0

I'm debugging the following SQL statement, trying to understand how it's behaving.

I'm surprised to find that if I change the NOT EXISTS to just EXISTS (and querying against the same, unchanged data), I get the exact same output (which is a count of the rows, e.g., 237). How can this be?

I expected that changing the NOT EXISTS to just EXISTS would change it from returning a positive number of rows (e.g., 237) to returning 0.

SELECT count(*) FROM blog_tags
WHERE blog_tags.subscribed = true
AND blog_tags.special = true
AND EXISTS (
    SELECT 1
    FROM tags
    INNER JOIN blog_tags AS bt ON bt.tag_id = tags.id
    INNER JOIN blogs ON bt.blog_id = blogs.id
    WHERE blogs.org_id = 22
    AND NOT EXISTS ( /* Removing the "NOT" on this line has no effect */
        SELECT 1
        FROM blog_tags
        INNER JOIN tags AS tg ON blog_tags.tag_id = tg.id
        INNER JOIN blogs AS t ON blog_tags.blog_id = t.id
        WHERE t.org_id = 4
        AND t.active = true
        AND t.type = 'foo'
        AND t.priority_id = blogs.priority_id
        AND tg.name = tags.name
    )
);

I'm wondering if I'm conceptually understanding this incorrectly. Re-writing it as psuedo-code:

/* select_1 */
SELECT count(*) FROM sometable_1
WHERE condition_1a
AND condition_1b
AND EXISTS (
    /* condition_1c (the entire EXISTS inside these parentheses) */
    /* select_2 */
    SELECT 1
    FROM sometable2
    INNER JOIN join_expression_1a
    INNER JOIN join_expression_1b
    WHERE condition_2a
    AND NOT EXISTS ( /* Removing the "NOT" on this line has no effect */
        /* condition_2b (the entire NOT EXISTS inside these parentheses */
        /* select_3 */
        SELECT 1
        FROM sometable1
        INNER JOIN join_expression_2a
        INNER JOIN join_expression_2b
        WHERE condition_3a
        AND condition_3b
        AND condition_3c
        AND condition_3d
        AND condition_3e
    )
);

Following are my interpretations of the above psuedo-code. Are these interpretations true?
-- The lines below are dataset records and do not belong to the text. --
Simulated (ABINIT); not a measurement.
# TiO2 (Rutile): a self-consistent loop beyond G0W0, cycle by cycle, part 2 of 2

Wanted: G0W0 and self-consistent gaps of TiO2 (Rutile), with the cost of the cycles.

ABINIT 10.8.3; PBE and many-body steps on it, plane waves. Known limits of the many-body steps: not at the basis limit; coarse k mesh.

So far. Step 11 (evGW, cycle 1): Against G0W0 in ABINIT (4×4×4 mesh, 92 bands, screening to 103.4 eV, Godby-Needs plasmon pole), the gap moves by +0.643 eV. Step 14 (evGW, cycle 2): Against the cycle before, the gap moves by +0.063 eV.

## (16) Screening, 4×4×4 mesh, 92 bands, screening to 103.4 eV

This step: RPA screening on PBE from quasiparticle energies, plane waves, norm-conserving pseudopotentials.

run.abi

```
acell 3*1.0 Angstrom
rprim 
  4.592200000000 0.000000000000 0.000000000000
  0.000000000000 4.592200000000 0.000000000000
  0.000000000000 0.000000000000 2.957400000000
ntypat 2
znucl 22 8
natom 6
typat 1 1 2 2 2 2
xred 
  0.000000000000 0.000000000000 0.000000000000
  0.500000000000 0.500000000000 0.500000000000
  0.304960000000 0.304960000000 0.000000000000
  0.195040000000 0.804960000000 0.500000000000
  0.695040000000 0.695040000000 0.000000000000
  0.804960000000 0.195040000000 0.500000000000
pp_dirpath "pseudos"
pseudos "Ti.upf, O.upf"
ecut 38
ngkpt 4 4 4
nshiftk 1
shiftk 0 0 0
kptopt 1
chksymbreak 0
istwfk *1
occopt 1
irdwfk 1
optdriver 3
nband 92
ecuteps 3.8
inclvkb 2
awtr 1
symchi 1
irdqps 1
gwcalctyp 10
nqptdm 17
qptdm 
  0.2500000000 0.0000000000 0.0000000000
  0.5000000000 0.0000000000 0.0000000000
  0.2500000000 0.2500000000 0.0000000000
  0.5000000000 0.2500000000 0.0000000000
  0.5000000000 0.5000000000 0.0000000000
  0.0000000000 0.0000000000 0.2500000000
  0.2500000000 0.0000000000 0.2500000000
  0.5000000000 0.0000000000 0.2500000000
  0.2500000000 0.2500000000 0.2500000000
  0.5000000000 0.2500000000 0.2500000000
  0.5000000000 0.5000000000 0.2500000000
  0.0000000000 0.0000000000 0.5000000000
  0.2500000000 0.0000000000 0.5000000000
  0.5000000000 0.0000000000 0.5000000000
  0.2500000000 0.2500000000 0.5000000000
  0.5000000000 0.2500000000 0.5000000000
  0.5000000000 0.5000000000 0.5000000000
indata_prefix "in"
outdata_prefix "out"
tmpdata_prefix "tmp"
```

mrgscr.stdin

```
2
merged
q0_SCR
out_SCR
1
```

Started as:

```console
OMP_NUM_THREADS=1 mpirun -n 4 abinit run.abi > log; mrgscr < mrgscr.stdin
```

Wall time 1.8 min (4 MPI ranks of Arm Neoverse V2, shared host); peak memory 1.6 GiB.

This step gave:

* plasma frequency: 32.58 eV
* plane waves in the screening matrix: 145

  1. count(*) can only return a non-zero number of rows if (condition_1a AND condition_1b AND condition_1c) are True
  2. condition_1c is only True if (condition_2a=True AND condition_2b=False)
  3. if the entire expression returns a non-zero number of rows, then condition_2b must be False in order for the NOT EXISTS to be True.
  4. if the entire expression returns a non-zero number of rows, then changing NOT EXISTS to EXISTS should cause the entire expression to return 0.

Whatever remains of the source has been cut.